RETIRED — After 20 years of service on the International Executive Council, Myles Calvey is stepping down. He will remain business manager of Boston Local 2222 and be replaced on the IEC by Boston Local 103 Business Manager Lou Antonellis.
Calvey started working at New England Telephone in 1968 while a senior in high school. Employees chose to disband their independent local three years later and voted to join the IBEW in late 1970. Calvey, who had moved from office gofer to the splicing and installation department, was initiated into Local 2222 in early 1971.
What Calvey jokingly calls his “illustrious military career” began in 1969, when he was drafted into the National Guard.
“I was a cook, and I’m pretty sure no one died from my food,” he said. He said he was never deployed farther than Somerville, Mass., where he grew up, which suited him fine.
“I am a pacifist with a capital P,” he said.
For the next two decades, when he wasn’t feeding the reserves, Calvey installed phone service in homes and businesses across Massachusetts.
“I loved working with the tools,” he said.
But in 1984, the breakup of the Bell monopoly over the U.S. telecommunications infrastructure came to New England, and everything changed for Calvey and the industry.
Long-distance service was shifted to AT&T and opened to competition. Local calls were split among nine companies collectively called the Baby Bells.
Calvey was assigned to AT&T, but most of the membership of Local 2222 was still with the Baby Bell NYNEX and Calvey fought to be transferred there with an eye on running again for the executive board.
“I ran in 1982 and was trounced,” he said. “But I ran again in 1985 and won a seat on the executive board and was elected vice president of the local.”
“I get on my hands and knees and thank God for the IBEW.”
– Local 2222 Business Manager Myles Calvey, who is stepping down from the IEC
Three years later, he took over as business manager.
That year, he said, the local had 6,824 members. But after three decades of consolidation, breakups, technological revolution and private equity raids, the local was decimated.
The worst years, he said, were in the mid-’90s when the computer revolution fully arrived.
“They called it ‘process reengineering,’” he said. “Between 1995 and 2000, we lost nearly all our support staff. When I started, we had 1,000 clerks, today maybe 150.”
Local 2222 has just over 1,300 members today, and only 900 or so work for the successor to New England Telephone, Verizon.
Calvey was elected chairman of telecom System Council T-6, which covers all of New England, in 1994, a position he still holds. He was also chair of Telecom Council TCC-2, which brings together all locals with members working at Verizon, from 2001 until about 2008.

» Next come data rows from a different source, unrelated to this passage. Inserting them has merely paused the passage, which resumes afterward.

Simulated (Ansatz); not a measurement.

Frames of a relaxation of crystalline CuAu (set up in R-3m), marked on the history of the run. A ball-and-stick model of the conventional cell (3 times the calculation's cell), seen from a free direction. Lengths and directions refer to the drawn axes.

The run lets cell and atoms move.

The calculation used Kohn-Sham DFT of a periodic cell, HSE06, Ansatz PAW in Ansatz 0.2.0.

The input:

Decades of turbulence reached bottom during the NYNEX strike of 1989. At least 60,000 union workers — most from the system council but some from the Communications Workers of America — walked off the job for more than four months.
“The whole relationship with the company was knockdown. Everything was a fight,” he said.
The company wanted workers and retirees to start paying for health care. The unions were able to fight that off for nearly 20 years. But the strike was long, dark and eventually deadly. An IBEW member who walked the picket during the day and worked in a factory at night was electrocuted and a CWA member walking the picket line was run over and killed by the daughter of a manager.
“It was a war zone. It changed us forever. It changed all of labor relations in the telecoms,” he said. “The company finally came to us and asked how we stop this. We told them: ‘Fire the bad managers. Change the bad policies.’ And we started to rebuild the relationship.”
The relationship had some ups and more downs, and what followed was a procession of layoffs and redundancies. Today, the system council represents about 2,000 workers.
In 2005, International President Edwin D. Hill asked Calvey if he would serve on the International Executive Council. He has been grateful ever since.
“I’m a telephone guy. I can’t pretend I was so astute about the IBEW. It really opened my eyes, and I served with legends of this Brotherhood,” he said.
Calvey said he is retiring from the IEC so Antonellis has time to make an impact before the International Convention in 2026 — and leaving the IEC after a round 20 years makes sense.
“I get on my hands and knees and thank God for the IBEW. I couldn’t have asked for a better life,” he said.